These two actions are brought to recover for the conscious suffering and death of the plaintiff’s intestate, hereafter termed the plaintiff, alleged to have been caused by a defective condition of a highway. There was evidence tending to show that the accident occurred in this way: The plaintiff, a milkman, was watering his horse at a fountain in the street between eight and nine o’clock of a misty morning, when an automobile carefully driven came upon the street and, by reason of the extremely slippery condition of its surface due to its being oiled on the preced*464ing afternoon by those in charge of the defendant’s streets, began to skid, could not be controlled, and came into collision with the plaintiff’s milk wagon, whereby the plaintiff was injured and subsequently died.
1. There was evidence that the defendant failed in the performance of its statutory duty to maintain the way reasonably safe for travel, and permitted to exist a defect consisting of extraordinary slipperiness in the surface of the street. Mere smoothness and slipperiness of a sidewalk may be a defect. Cromarty v. Boston, 127 Mass. 329. Moynihan v. Holyoke, 193 Mass. 26. Oil spread upon the surface of the street, thus rendering it unreasonably slippery, is in no wise, distinguishable, so far as concerns the legal principles involved, from the Hyatt lights in issue in these cases. Zegeer v. Barrett Manuf. Co. 226 Mass. 146.
2. Cities and towns are not required by the law to make special provisions in order to keep all their public ways at all times in condition for the safe passage of automobiles, bicycles and other mechanisms for travel newly devised and unthought of at the time when the statute imposing the general duty as to repairs of ways and liability for defects therein was enacted. But they are obliged to keep their ways reasonably safe and convenient for travel generally, having regard to all the circumstances. Automobiles are recognized by the law as a legal method of travel. Elaborate statutory provisions are made for their registration, for the licensing of those who operate them, and for their management upon public ways. It is common knowledge that at present in this Commonwealth a vastly larger number of people travel upon the highways in automobiles than in horse drawn vehicles. The care as to the repair of ways cast upon municipalities by the statutes has reference to all kinds of legitimate travel, including that rightly undertaken in automobiles. Although special provisions for their safety are not demanded, their presence cannot be ignored. The subject is considered fully in Doherty v. Ayer, 197 Mass. 241, and need not here be discussed again.
3. There was ample evidence of the due care of the person driving the automobile which struck the plaintiff’s wagon. The mere fact that it skidded does not show negligence. Williams v. Holbrook, 216 Mass. 239. Loftus v. Pelletier, 223 Mass. 63.
4. If the conduct of the driver of the automobile was cautious, *465then his intervention between the defect and the injury would not as matter of law break the direct causal connection between the injury to the plaintiff and the failure of duty on the part of the defendant. Hayes v. Hyde Park, 153 Mass. 514. McMahon v. Harvard, 213 Mass. 20.

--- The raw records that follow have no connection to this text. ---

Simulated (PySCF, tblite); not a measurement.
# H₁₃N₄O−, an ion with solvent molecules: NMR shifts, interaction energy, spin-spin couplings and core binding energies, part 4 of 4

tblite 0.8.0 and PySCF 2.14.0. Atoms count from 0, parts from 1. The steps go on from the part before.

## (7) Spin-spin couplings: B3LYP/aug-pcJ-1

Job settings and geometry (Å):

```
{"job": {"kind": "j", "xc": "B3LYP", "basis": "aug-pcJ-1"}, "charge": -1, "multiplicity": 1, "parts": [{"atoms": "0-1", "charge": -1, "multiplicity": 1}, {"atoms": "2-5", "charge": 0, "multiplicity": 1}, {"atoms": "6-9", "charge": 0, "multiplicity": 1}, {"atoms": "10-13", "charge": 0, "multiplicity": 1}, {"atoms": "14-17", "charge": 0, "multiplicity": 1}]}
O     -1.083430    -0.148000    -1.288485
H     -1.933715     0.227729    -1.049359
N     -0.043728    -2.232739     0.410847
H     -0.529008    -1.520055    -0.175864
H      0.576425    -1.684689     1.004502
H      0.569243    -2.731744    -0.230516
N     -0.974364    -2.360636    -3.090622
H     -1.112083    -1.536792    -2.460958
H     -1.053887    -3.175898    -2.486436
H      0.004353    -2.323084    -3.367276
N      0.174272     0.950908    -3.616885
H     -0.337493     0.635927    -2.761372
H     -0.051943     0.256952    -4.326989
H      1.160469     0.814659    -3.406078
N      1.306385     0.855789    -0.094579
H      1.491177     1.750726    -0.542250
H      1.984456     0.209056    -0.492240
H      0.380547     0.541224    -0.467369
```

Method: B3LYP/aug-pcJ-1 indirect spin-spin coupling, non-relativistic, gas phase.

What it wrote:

5. The fact that the oil was spread upon the street under the direction of the defendant’s superintendent of streets was important chiefly on the question of reasonable notice to the defendant of the existence of the defect. It was of no consequence whether the defendant was responsible for his negligence or not. The liability of the defendant is founded on its failure to keep its street reasonably safe for travel and to remedy a condition likely to be dangerous. That might be found to exist quite independent of its liability for negligence of its superintendent of streets. Burditt v. Winchester, 205 Mass. 493. Pratt v. Cohasset, 177 Mass. 488.
6. If the rain of the night intervening between the oiling and the accident was the factor which created the danger, then it might have been found that the rain should have been anticipated or its effects guarded against by warning, sanding, or otherwise. Johnson v. Worcester, 172 Mass. 122, 124.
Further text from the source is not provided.